Find the linear transformation

[Physicsissuef]

dim(f(U))=dim(U)-dim(kernel(f)). No, that's not different from what Halls is saying. It's not a definition, it's a theorem.

kernel(f)?
Is it kernel(f(U))?
Why dim(kerF)=1
f(x,y)=(x,0)
(x,0)=(0,0)
x=0
so kerF=0

 

[Dick]

(0,1) is in the kernel of f.

 

[Physicsissuef]

(0,1) is in the kernel of f.

How did you find it?

 

[Dick]

It found me. f(0,1)=(0,0). I just looked at the definition of f.

 

[Physicsissuef]

It found me. f(0,1)=(0,0). I just looked at the definition of f.

Sorry, and how will you find it for my example?
f(x,y)=(x+y,y)??
(x+y,y)=(0,0)
or?

 

[Dick]

(x+y,y)=(0,0) means x+y=0 and y=0. Solve those linear equations. What's the solution?

 

[Physicsissuef]

(x+y,y)=(0,0) means x+y=0 and y=0. Solve those linear equations. What's the solution?

yes
x=0
y=0
so the kernel is 0.

I am saying that for (x,0)
(x,0)=(0,0)
so the kernel is 0
cos x=0

 

[Dick]

If you are saying for f(x,y)=(x,0) that the kernel is (0,0), then you are wrong. Yes, the equations you get are x=0 and 0=0. There's no y in those equations. That means y can be anything.

 

[Physicsissuef]

If you are saying for f(x,y)=(x,0) that the kernel is (0,0), then you are wrong. Yes, the equations you get are x=0 and 0=0. There's no y in those equations. That means y can be anything.

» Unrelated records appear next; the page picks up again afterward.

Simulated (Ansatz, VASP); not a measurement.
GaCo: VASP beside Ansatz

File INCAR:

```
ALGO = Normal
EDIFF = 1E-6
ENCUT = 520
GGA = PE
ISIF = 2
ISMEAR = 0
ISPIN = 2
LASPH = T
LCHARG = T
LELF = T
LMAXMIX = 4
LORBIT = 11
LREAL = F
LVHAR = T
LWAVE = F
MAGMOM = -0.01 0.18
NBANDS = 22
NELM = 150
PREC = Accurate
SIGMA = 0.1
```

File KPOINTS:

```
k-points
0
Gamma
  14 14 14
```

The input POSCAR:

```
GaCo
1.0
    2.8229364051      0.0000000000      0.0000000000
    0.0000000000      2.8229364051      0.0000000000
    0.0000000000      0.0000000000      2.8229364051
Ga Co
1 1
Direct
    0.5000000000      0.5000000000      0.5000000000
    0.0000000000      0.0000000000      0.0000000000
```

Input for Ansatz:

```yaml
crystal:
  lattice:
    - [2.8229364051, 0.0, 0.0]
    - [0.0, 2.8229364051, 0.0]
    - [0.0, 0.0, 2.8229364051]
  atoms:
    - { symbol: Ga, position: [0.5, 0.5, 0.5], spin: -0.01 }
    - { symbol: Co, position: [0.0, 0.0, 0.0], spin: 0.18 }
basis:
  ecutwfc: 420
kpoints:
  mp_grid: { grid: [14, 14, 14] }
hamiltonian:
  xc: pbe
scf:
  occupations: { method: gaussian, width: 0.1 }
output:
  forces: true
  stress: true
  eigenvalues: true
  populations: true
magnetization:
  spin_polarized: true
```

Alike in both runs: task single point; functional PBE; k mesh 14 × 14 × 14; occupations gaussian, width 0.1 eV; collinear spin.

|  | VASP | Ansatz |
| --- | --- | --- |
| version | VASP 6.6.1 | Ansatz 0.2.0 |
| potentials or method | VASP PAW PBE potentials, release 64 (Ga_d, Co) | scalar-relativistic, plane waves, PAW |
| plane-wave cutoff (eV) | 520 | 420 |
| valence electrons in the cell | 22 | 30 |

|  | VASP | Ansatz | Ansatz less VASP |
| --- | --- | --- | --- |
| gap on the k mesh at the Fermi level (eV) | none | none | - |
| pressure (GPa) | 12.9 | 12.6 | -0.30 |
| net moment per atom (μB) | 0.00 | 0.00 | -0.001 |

R² tells me that there should be 2 variables, that's why, right?
can I write (x,0), just like x?
in that case R²-> R, right?

 

[Dick]

R² tells me that there should be 2 variables, that's why, right?
can I write (x,0), just like x?
in that case R²-> R, right?

You want to figure out for what values of x and y that f(x,y)=(x,0)=(0,0). x=0 and y=anything. Period.

 

[Physicsissuef]

Can I write x instead of (x,0)
so f(x,y)=x instead of f(x,y)=(x,0)?

 

[Dick]

You can write anything you please. As long as you know f(x,y)=x and f(x,y)=(x,0) are two different linear maps. Their 'codomains' are different.

 

[Physicsissuef]

You can write anything you please. As long as you know f(x,y)=x and f(x,y)=(x,0) are two different linear maps. Their 'codomains' are different.

and f(x,0)=(x,0)
f(0,y)=(0,y)
Is not correct right? (about f(x,y)=(x,0) )
it is correct that
f(x,0)=(x,0)
f(0,y)=(0,0)
right?

 

[Dick]

Yes, that's right.

 

[Physicsissuef]

and dim(f(U))=dim(kerf), just in this case, or always??

 

[Dick]

Just in this case. Not always. If f(x,y,z)=(x,0,0), dim(f(U))=1 and dim(ker(f))=2.

 

[Physicsissuef]

Just in this case. Not always. If f(x,y,z)=(x,0,0), dim(f(U))=1 and dim(ker(f))=2.

Ok, thank you very much for the help. I appreciate your efforts to help me. Thanks again.